One of Chicago’s most recognizable and appreciated radio hosts has died.
Milt Rosenberg, who spent 39 years at Tribune’s WGN-AM passed away recently from complications of pneumonia.
Born as Milton J. Rosenberg in 1925 in New York City, attended Brooklyn College, University of Wisconsin and the University of Michigan, where he became an instructor in psychology. He later served as a professor of psychology at the University of Chicago. Rosenberg also authored several articles in professional journals and political magazines.
Rosenberg joined WGN in 1973 as host of Extension 720, with topics ranging from political issues and the arts to entertainment to financial investment. Among the numerous guests who appeared on his show included David Brinkley, Jimmy Carter, Henry Kissinger, Jim Lerher, Bill Murray, Carl Sagan, Maragret Thatcher, and many others. His shows were praised for intelligent conversation – something lacking on talk radio today. During his time on the air, Rosenberg dominated the ratings in his late-night time slot. Rosenberg was certainly part of WGN Radio’s heyday, which included talent such as Wally Phillips, Roy Leonard, and Bob Collins.

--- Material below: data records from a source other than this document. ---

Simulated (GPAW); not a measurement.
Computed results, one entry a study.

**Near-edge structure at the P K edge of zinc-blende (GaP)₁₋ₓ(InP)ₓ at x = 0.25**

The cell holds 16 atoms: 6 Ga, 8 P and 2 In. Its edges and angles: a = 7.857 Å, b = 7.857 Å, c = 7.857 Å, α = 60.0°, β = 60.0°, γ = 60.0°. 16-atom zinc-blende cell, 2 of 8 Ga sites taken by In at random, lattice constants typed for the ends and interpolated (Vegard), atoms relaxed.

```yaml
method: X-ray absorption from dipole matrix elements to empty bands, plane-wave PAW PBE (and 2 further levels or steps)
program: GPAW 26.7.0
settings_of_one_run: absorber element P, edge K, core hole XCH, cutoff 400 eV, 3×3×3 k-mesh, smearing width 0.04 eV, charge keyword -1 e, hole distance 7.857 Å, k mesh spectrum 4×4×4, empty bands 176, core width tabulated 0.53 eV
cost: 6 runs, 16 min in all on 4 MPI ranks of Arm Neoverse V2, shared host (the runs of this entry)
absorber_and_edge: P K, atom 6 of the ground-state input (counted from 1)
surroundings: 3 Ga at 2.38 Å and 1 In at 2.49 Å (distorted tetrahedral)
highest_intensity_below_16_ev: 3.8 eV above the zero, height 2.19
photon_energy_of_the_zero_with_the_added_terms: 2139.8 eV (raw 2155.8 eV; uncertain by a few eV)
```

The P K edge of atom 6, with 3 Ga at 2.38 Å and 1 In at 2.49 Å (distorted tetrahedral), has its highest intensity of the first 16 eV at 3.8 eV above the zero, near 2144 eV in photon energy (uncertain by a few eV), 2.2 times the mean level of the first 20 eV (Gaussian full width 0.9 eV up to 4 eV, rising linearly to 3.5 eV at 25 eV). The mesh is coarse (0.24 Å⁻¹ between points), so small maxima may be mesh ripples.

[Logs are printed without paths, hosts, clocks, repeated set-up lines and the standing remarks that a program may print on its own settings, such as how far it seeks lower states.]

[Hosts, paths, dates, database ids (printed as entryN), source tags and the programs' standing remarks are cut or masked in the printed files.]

In 2012, WGN announced Milt Rosenberg’s “retirement” after 39 years – in a move some speculated as a ruse to push him out the door. The move was unpopular with listeners.
Rosenberg’s WGN podcasts were among the most-downloaded and he started his own in 2013, titled The Milt Rosenberg Show. But as time went on, his podcasts became more and more infrequent. Rosenberg returned to the airwaves via WCGO-AM in Aurora in 2015, but lasted only seven months due to budget cuts.
This is what yours truly posted on Twitter this morning:
Milt Rosenberg should be the blueprint all radio talk shows should follow. Whether you agreed with his views or not, you can't deny the success he had and how he related to the listener. A true Chicago radio legend. #RIP
— T Dog Media (@tdogmedia) January 10, 2018
Milt Rosenberg is survived by wife Marjorie Anna King, son Matthew, and two grandchildren.